The rear housing 102b may provide mounting strap pass-thrus 116 that are configured to accommodate a mounting strap (FIG. 8), which is passed through the mounting strap pass-thrus 116 and around a supporting feature, for example, a tree (FIG. 8), to tether the camera unit 100 to such supporting feature. As a complement to such a tether, the rear housing 102b may further include multiple, in this case four, “tree grabbers” 118 that function to press against the supporting feature to fix the position of the camera unit 100 position and better hold it in place when tethered.

The rear housing 102b may incorporate a T-post mounting system 120 inclusive of a recessed element 120a to accommodate a studded T-post (FIG. 9) and recesses 120b to receive releasable fasteners 120c to secure a post clamp 120d. Operatively, a studded T-post is positioned so that the studded surface of the T-post is received within the recessed element 120a. The post clamp 120d is then positioned so as to “sandwich” the T-post between the rear housing 102b and the post clamp 120d. In an embodiment, the recesses 120b are threaded and the post clamp 120d accommodates complementary threaded fasteners 120c that are inserted and secured within the recesses 120b. The T-post mounting system 120 provides a user a mounting option when trees or other natural features are not readily available or when other mounting options are desirable.

To better ensure the physical security of the camera unit 100 once it is placed at a monitoring site, the housing 102 may further include a security cable pass-thru 122 to accommodate a steel cable (or other cable-like element) with a locking mechanism (not shown). Operatively, once the camera unit 100 is positioned and secured to a supporting feature, a cable is passed through the security cable pass-thru 122 to (a) encompass the supporting feature or (b) secure the camera unit 100 to a proximate, immobile object (not shown). Additionally, the housing 102 may further include an integrated lock point 124, which is formed when the front housing 102a and the rear housing 102b are brought together, to create a common pass-thru. Through such pass-thru, a standard lock (e.g., combination, keyed) or other securing element (e.g., carabiner, clip) (not shown) may be inserted and secured to ensure that the housing 102 is not readily opened and better ensure that an unintended person does not access the interior of the camera unit 100.
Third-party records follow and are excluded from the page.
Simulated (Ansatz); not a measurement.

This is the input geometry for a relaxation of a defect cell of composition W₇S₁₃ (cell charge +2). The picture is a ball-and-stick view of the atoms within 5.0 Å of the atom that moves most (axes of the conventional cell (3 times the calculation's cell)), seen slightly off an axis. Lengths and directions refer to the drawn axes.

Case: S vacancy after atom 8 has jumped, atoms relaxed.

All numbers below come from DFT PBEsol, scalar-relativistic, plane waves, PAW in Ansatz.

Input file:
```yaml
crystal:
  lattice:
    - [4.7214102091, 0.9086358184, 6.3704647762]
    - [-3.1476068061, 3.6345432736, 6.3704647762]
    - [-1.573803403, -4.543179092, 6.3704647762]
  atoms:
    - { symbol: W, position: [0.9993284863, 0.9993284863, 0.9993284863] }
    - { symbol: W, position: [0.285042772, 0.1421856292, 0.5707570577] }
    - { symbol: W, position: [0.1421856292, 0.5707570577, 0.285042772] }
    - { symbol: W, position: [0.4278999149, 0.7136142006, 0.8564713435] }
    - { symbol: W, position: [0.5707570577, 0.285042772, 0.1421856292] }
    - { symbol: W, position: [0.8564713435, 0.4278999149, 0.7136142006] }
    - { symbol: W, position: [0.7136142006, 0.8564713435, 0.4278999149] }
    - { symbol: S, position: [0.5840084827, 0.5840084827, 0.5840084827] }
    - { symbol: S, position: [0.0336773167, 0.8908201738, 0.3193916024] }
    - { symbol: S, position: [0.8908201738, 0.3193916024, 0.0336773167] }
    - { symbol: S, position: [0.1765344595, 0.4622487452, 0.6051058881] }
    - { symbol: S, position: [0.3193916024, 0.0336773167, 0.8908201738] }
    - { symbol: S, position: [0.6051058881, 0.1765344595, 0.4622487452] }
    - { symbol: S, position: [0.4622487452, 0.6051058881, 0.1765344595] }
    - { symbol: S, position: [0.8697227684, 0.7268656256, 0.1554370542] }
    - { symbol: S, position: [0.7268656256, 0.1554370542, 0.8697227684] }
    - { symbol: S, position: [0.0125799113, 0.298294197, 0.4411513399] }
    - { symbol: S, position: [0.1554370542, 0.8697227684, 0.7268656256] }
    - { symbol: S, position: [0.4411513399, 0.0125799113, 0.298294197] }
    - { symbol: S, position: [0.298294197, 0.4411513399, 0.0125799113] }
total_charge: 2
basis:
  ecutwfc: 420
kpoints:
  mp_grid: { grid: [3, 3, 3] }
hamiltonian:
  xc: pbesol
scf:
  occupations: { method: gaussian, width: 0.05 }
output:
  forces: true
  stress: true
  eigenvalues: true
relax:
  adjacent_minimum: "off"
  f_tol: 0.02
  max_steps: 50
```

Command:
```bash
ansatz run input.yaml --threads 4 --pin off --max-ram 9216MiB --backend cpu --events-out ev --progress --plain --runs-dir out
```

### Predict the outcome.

In a closed position, as shown, the front housing 102a and the rear housing 102b are brought together, pivoting around hinge 129 (FIGS. 1A and 1C). Once brought together, the front housing 102a and the rear housing 102b are secured relative to one another using latches 126. The latches 126 apply a constant, even pressure against the front housing 102a and the rear housing 102b, which causes seal 128 (FIG. 1C), formed into the rear housing 102b, to compress against an edge of the front housing 102a to create a weatherproof or waterproof seal against environmental intrusion. The illustrated configuration is but one embodiment, and to those skilled in the art, the latches 126 could be sliding in nature, could be threaded fasteners, or could be other structural configurations. Moreover, to those skilled in the art, it is known that the seal 128 may be external to the housing 102 or a combination of internal and external structures or elements.

With regard to FIG. 1C, an interior control panel 130 of the camera unit 100 is shown, such control panel 130 is accessible when the latches 126 are disengaged and the rear housing 102b is opened. In addition to covering electronics and components (FIG. 1D) internal to the front housing 102a, the control panel 130 offers users a power switch 132 to enable a user to activate and deactivate the camera unit 100. The control panel 130 may further offer dip switches 134 (or other like element) to uniquely identify each camera unit 100 for purposes of, in one embodiment, communicating and controlling external devices, which will be discussed below regarding alternative embodiments. As an alternative to switches 134, the camera unit 100 may include a digital “signature,” established by software or firmware, which is preferably easily and readily programmable by a user based on environment, needs, and operational requirements.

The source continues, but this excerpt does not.